Visiting Speakers - Spring 2008
See Also: Spring 2010 | Fall 2009 | Fall 2008 | Spring 2008 | Fall 2007 | Spring 2007 | Fall 2006
Jonathan Kvanvig
Distinguished Professor of Philosophy at Baylor University
Date: May 5, 2008
Time: 3:30pm -
Place: 1210 McClung Tower
Title: "Recent Attempts to Avoid the Problem of the Value of Knowledge"
Hugh LaFollette
Cole Chair in Ethics at the University of South Florida [St Petersburg]
Date: May 1, 2008
Time: 5:00pm
Place: 1210 McClung Tower
Title: "Licensing Parents Revisited"
Dr. Stephen Cohen
University New South Wales
Date: April 22, 2008
Time: 3:30pm
Place: 1210 McClung Tower
Title: "Promoting Ethical Judgement in an Organizational Context"
Professor Cohen is a candidate for the Philosophy Department Head position.
Dr. Carolyn Merchant
University of California, Berkeley
Date: April 21, 2008
Time: 4:00pm (refreshments at 3:30)
Place: McClung Museum Auditorium
Title: "Reinventing Eden: the Fate of Nature in Western Culture"
The mainstream narrative of Western culture is a story of the recovery of the garden of Eden. Since the seventeenth century, using science, technology, and capitalism, the New World wilderness has been transformed into a cultivated garden, reversing the precipitous fall from Eden and redeeming both nature and human beings. Fallen nature (Eve) was reinvented as a garden by male agency (fallen Adam). This modern, progressive story, however, is recast as a postmodern narrative by ecofeminists and environmentalists and as a chaotic narrative by postmodern science. Both challenges have implications for a new ethic of partnership between humanity and nature.

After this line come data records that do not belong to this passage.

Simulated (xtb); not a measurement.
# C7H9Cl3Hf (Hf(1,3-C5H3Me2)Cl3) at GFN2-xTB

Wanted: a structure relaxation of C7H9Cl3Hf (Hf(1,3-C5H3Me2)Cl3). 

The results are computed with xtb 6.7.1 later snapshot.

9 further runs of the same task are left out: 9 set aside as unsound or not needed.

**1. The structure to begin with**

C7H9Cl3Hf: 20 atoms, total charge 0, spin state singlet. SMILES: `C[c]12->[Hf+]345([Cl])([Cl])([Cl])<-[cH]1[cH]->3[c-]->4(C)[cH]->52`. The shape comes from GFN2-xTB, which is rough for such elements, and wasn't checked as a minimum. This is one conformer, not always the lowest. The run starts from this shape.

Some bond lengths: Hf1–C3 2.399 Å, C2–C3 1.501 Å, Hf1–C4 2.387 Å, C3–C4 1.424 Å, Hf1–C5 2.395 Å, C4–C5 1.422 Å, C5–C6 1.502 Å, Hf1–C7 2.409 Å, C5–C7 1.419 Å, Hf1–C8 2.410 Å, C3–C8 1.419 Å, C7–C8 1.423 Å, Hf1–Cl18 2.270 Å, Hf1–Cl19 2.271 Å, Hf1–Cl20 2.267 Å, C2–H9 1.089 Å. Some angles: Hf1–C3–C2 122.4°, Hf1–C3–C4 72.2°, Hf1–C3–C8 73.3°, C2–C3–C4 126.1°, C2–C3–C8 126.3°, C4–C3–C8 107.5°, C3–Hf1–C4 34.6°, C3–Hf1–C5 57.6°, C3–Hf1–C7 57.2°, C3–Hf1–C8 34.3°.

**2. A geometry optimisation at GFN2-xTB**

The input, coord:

Perhaps best known for her work The Death of Nature (1980 and 1990), Carolyn Merchant is a professor of Environmental History at the University of California, Berkeley. Her works spans the fields of gender studies, history of science and ecology from the early modern period to the present. One of her recent works Reinventing Eden: The Fate of Nature in Western Culture shows how environmental degradation as we understand it now stems in large part from historical interpretation of the Garden of Eden and humankind’s control over nature.
Gilbert Meilaender
Phyllis and Richard Duesenberg Professor of Christian Ethics at Valparaiso University.
While here, Meilaender will give two presentations:
- "What Does it Mean to be Human?"
Thursday February 28th @ 7pm in Lindsay Young Auditorium (1st floor Hodges Library)
A conversation between Meilaender and Dr. John Hardwig (Head of Philosophy Department and specialist in Bioethics)
- "Human Dignity: Exploring and Explicating the Council's Vision"
Friday February 29 @ 3.30pm in 1210-11 McClung Tower.
About Gilbert Meilaender
Before coming to Valparaiso in 1996 Gilbert Meilaender taught at the University of Virginia (1976-78) and at Oberlin College (1978-96). He has served on the Editorial Board and as an Associate Editor of the Journal of Religious Ethics. He has also served as an Associate Editor for Religious Studies Review, on the Editorial Board of the Annual of the Society of Christian Ethics, and on the Editorial Advisory Board of First Things. His published work falls generally into the area of religious ethics. Most recently he has edited (together with William Werpehowski) The Oxford Handbook of Theological Ethics (2005). He has a special interest in bioethics, is a Fellow of the Hastings Center, and has been a member of the President's Council on Bioethics since its inception in January, 2002. Meilaender's book, Bioethics; A Primer for Christians, is currently in its 2nd edition.